My massive short story output has left me with two drawers of a
file cabinet crammed with manila envelopes containing manuscripts,
and two shoeboxes in the bottom drawer stuffed with roughly 200
rejection slips (I’ve always been a firm believer in multiple
submissions) from some of America’s most prominent magazines. How
was I to know that The New Yorker received 8,000
submissions per month?
These stories all reflect who I was reading at the time I wrote
them. This is a cautionary tale, of course, because the short story
writer who writes like that has no business writing stories. T.S.

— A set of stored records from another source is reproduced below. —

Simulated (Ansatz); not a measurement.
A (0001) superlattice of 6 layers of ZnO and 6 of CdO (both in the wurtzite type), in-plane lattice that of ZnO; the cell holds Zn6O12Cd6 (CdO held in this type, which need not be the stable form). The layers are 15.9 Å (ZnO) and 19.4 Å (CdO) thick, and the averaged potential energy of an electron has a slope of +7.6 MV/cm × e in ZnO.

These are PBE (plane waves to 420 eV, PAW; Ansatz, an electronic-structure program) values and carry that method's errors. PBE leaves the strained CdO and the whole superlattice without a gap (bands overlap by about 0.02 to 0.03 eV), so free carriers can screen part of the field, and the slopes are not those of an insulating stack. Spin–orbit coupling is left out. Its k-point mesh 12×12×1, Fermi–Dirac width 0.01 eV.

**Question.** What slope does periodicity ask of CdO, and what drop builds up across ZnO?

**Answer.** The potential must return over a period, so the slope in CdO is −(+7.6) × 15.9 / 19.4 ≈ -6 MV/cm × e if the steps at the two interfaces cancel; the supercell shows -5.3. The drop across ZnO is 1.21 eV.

Eliot said: “Bad writers imitate; good writers steal.” The author
of “The Wasteland” proved that plagiarism is the spice of the
literary life. Though reflecting the general decline of Western
Civilization, they don’t make plagiarists like they used to. After
all, who do we now have to compare to Shakespeare hijacking big
chunks of Julius Caesar out of Plutarch? Doris Kearns
Goodwin? But I digress. Back to my honestly executed and extremely
bad short stories.
I had the standard terse Hemingway phase that slowly evolved
into a convoluted Faulkner one, where the sentences seemed to run
all the way to my rejection slip- choked mailbox. I had a Joseph
Conrad-Graham Greene-Robert Stone period, where all my male
characters were alienated, nihilistic Vietnam veterans who dealt
drugs, drank tequila from the bottle, had torrid love affairs with
beautiful, dissipated women, and died violently in exotic locales
like Thailand or Mexico. John Cheever was a temporary enthusiasm as
I tried to apply his American suburban-angst motif to the “New
West” when I moved here over a decade ago, as was Flannery O’Connor
as I attempted to inject a bit of her Southern Gothic outlook into
the life of small town Wyoming. I also wrote poor parodies of Larry
McMurtry and Thomas McGuane, two contemporary Westerners who
actually know the territory.
One “McGuanesque” entitled “And Jack Again” was published in
Caldera, a “little magazine” (now defunct) out of glitzy
Jackson, Wyoming. Little magazines brought out in upscale Rocky
Mountain resort towns differ from their more staid academic
counterparts in that they aren’t publicly supported, are infused
with a narcissistic center-of-the-universe “sense of place,” and
are published by pseudo-creative liberals with trust funds. In
short, tons of private money on hand but no talent. They would
drown in ennui and existential dread if they didn’t have a bad
magazine to put out. I found it paradoxical that these earnest
little rags always had money to “plow back into the magazine,” but
paid their writers nothing but contributor copies.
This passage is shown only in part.